Can you provide the source code of your application or is it closed source ?
If yes, can you compile you application with clang sanitizers? That would definitely help to detect where exactly invalid memory is read.
Edit: Apparently you can only do the sanitizer thing on Linux, but can you try it anyway to see, in case it just happens to run by chance on Linux
I'm attempting to do so now, but I'm running into a wall: lldb is borked, to update it I need tot update XCode (oh joy), which in turn requires an OS update...
And when I tried to install gdb, brew basically told me the same thing for once.
At the very least it'll be a few hours in order to get all that done, as OS X is not particularly speedy when doing major upgrades in my experience.

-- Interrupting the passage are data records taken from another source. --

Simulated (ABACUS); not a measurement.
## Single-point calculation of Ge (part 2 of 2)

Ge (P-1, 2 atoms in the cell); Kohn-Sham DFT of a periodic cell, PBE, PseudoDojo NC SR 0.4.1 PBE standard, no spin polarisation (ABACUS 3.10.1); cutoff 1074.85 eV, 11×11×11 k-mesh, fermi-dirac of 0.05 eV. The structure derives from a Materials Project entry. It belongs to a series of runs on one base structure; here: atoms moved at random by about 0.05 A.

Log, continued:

That's assuming it all goes well of course, and I'm not particularly trusting of Apple's competency regarding OS X stability, especially the last few years.
I'll post an update when I have it all sorted out.
@roflcopter The license is proprietary, but additional context wouldn't help anyway since it's all 100% safe code. Segfaults should be impossible.
Besides that though, I don't see how clang's sanitizers can help with rust code? Aren't those kinds of analyses rather PL-specific?
That reminds me: stack overflows are one common source of segfaults in safe code, as the part of the rust runtime which detects them and translates them into aborts is not yet bullet-proof.
A debugger backtrace would tell you immediately if that is the issue, but if that is not available, another way is to adjust your OS' stack size limit and check if it affects program behaviour (not sure how that is done on OSX).
Beyond that, well, since a segfault is a thin abstraction of a CPU fault, it can mean many other things: invalid instructions (e.g. use of a vector instruction set which is inappropriate for the host machine), memory safety bug in some other code that you are indirectly using...
Good idea! In fact, I think this may have been a critical insight in understanding issue.
I went back to rustc 1.25.0-nightly (616b66dca 2018-02-02) and added the various now-stablish feature attributes back in.
Then I compiled again, and bingo, my REPL works as it should.
I think that from this we can conclude it's a rustc issue.
But I don't have enough information to even submit a bug report. What exactly is going wrong here? Why do newer rustc versions cause segfaults at all on OS X? And why does it manifest only then?
In order to gain more information, I'd like to do something like a bisect install for the range of rustc versions between 2018-02-02 and now. Is anything like that available in rustup?
There is a utility called rust-bisect that automates some of the process.
Honestly, I myself just do it manually and call rustup override set nightly-YYYY-MM-DD && cargo run with different dates. Unless your project takes forever to build, it's not that tedious, and I'm there to catch anything unexpected (like a "failure" for the wrong reason).
Well, that was eerie -- seeing that date (2018-03-15) reminded me of when I tracked down what was, ultimately not a bug in rustc. It was, ultimately, a bug it the winit crate. Perhaps it's also related to the ! type?
The crate in the issue by palango uses dyld, a library that provides a neat way to load a dynamic library. My crate has no need for this feature at the moment.
It also manages to produce a backtrace, something my binary doesn't do when it segfaults.
My crate doesn't use !, at least not directly.
My crate doesn't use any unsafe code directly.
The Cargo.lock of my crate hasn't changed during e.g. the bisection I performed earlier.
FTR, other than point 5 I do not know which of these differences are significant and which are not.
Given the list above, if this issue turns out not to be a rustc bug then the segfault would very likely originate in a (transient) dependency of my crate. And in that case, I would look at the regex crate again (see one of my earlier posts).